If this is primarily a read-only list, with updates only done in the context of management activities, it should be possible to make queries against the table very rapid with proper indexes and queries on the client side.
I have a C# app which allows the user to update some columns in a DB. My problem is that I have 300.000 records in the DB, and just updating 50.000 took 30 mins. Can I do something to speed things up?
My update query looks like this:
UPDATE SET UM = 'UM', Code = 'Code' WHERE Material = 'MaterialCode'.

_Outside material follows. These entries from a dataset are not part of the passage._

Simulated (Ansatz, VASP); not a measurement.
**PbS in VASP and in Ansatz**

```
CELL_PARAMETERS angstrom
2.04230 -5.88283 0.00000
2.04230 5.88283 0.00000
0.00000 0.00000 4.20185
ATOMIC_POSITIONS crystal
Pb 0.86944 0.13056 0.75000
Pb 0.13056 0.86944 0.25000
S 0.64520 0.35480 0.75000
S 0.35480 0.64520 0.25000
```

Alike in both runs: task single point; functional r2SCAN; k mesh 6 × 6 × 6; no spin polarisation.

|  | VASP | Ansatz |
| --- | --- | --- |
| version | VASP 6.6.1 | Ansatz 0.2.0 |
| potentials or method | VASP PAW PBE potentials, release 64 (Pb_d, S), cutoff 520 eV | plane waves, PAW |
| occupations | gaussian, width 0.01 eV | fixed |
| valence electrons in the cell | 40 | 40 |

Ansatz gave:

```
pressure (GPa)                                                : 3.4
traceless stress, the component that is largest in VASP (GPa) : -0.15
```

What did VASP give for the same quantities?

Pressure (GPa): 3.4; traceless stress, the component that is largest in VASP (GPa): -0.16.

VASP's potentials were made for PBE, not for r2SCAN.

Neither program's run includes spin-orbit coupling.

My only unique constrain is Material. I read the file the user selects, and put the data in a datatable, and then I go row by row, and update the corresponding material in the DB
Limit the number of indexes in your database especially if your application updates data very frequently.This is because each index takes up disk space and slow the adding, deleting, and updating of rows, you should create new indexes only after analyze the uses of the data, the types and frequencies of queries performed, and how your queries will use the new indexes.
In many cases, the speed advantages of creating the new indexes outweigh the disadvantages of additional space used and slowly rows modification. However, avoid using redundant indexes, create them only when it is necessary. For read-only table, the number of indexes can be increased.
Use non clustered index on the table if the update is frequent.
Use clustered index on the table if the updates/inserts are not frequent.
C# code may not be a problem , your update statement is important. Where clause of the update statement is the place to lookout for. You need to have some indexed column in the where clause.
Another thing, is the field material, indexed? And also, is the where clause, needed to be on a field with a varchar value? Can't it be an integer valued field?
Performance will be better if you filter on fields having integers and not strings. Not sure if this is possible for you.
Up until now i've been using the C# "Guid = Guid.NewGuid();" method to generate a unique ID that can be stored as the ID field in some of my SQL Server database tables using Linq to SQL.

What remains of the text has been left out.